Parish Centrev2

Les Buttes, St Pierre du Bois - La Salle Paroissiale is centre left

Today the most important fact that differentiates a Guernsey parish from a UK parish is that in Guernsey the parish assemblies (or parish meetings as they are more often called) decide on the sums to be raised through parochial taxation to finance both secular and ecclesiastical expenditure. A parish meeting is analogous to a sitting of the States as only a parish meeting can approve budgets and accounts. In this analogy a Douzaine's role is similar to that of a States' Department in that it makes secular budget proposals to the parish meeting but acceptance of those proposals is entirely dependent upon the meeting's approval.

As the sums raised through parochial taxation have declined relative to those raised by the States, in particular since the introduction of income tax in the 1920s, so the importance of the parish meetings has declined. If the increase in parochial expenditure had kept pace with that of States expenditure over the last hundred years each parish would be raising an average of £7,500,000 annually through its rates and doubtless attendance at parish meetings would be higher than it is at present.

The Parochial Taxation Law makes no reference to Douzaines. The current procedures whereby the Douzaines compile the proposed budget for the forthcoming year is customary. The law requires only that the Constables publish proposed expenditure in the Gazette Officielle (the Publication) prior to the parish meeting for debate at that meeting. All that prevents a parishioner from asking the Constables to include a proposal in the Publication is that such a request is not customary.

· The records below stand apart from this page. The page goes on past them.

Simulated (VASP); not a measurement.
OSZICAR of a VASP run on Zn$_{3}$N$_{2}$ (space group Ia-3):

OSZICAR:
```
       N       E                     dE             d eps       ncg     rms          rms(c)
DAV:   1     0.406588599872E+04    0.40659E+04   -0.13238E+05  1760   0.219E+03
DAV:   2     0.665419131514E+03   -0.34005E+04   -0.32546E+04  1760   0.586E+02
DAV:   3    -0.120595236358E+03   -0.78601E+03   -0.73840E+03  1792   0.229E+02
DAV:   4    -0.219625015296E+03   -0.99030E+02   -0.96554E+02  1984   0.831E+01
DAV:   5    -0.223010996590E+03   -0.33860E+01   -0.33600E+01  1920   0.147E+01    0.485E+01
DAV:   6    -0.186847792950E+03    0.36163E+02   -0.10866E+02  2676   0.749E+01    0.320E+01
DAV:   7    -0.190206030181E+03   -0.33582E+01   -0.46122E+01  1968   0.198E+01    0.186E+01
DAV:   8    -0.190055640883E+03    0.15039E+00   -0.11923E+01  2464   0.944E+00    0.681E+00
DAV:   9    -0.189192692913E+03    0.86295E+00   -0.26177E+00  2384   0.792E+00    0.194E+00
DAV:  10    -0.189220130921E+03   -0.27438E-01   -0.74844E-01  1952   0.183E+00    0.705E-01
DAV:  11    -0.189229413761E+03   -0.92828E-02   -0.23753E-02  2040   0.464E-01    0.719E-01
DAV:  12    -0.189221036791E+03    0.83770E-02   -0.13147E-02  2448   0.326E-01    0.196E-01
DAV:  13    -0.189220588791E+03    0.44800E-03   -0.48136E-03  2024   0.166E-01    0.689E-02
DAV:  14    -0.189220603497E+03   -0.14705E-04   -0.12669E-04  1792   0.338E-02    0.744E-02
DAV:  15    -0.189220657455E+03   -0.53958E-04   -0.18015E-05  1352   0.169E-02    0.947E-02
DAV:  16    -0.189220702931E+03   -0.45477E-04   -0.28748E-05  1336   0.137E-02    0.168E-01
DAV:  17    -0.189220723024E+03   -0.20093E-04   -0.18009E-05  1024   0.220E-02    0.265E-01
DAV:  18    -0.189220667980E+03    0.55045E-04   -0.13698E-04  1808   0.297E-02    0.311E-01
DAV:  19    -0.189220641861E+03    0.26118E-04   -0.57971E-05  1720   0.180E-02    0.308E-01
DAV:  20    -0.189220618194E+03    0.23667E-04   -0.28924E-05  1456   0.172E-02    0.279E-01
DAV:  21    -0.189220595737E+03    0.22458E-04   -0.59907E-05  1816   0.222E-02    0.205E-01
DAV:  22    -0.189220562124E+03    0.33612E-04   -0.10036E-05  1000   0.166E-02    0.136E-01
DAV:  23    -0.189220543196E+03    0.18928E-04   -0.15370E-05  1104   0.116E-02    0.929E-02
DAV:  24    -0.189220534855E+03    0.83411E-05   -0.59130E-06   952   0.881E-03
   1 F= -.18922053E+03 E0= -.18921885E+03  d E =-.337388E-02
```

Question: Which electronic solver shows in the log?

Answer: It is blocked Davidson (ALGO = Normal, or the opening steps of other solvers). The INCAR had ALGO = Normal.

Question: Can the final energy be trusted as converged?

Until the 19th century parish meetings were held early in the morning on church property, outdoors if the weather was fine, and they were chaired by the rector. In 1902 the States decided to formally separate parish meetings into two parts; the first part, chaired by the rector, to consider ecclesiastical matters presented by the churchwardens and the second part, chaired by the Dean of the Douzaine, to consider secular matters. This change was of fundamental importance, it acknowledged the spread of literacy beyond the clergy, the non-Anglican denominations and the increasing secularisation of society.

The right to raise money for a wide variety of purposes, as enshrined in the Parochial Taxation Law and as exercised at parish meetings, lies at the heart of our parishes' autonomy.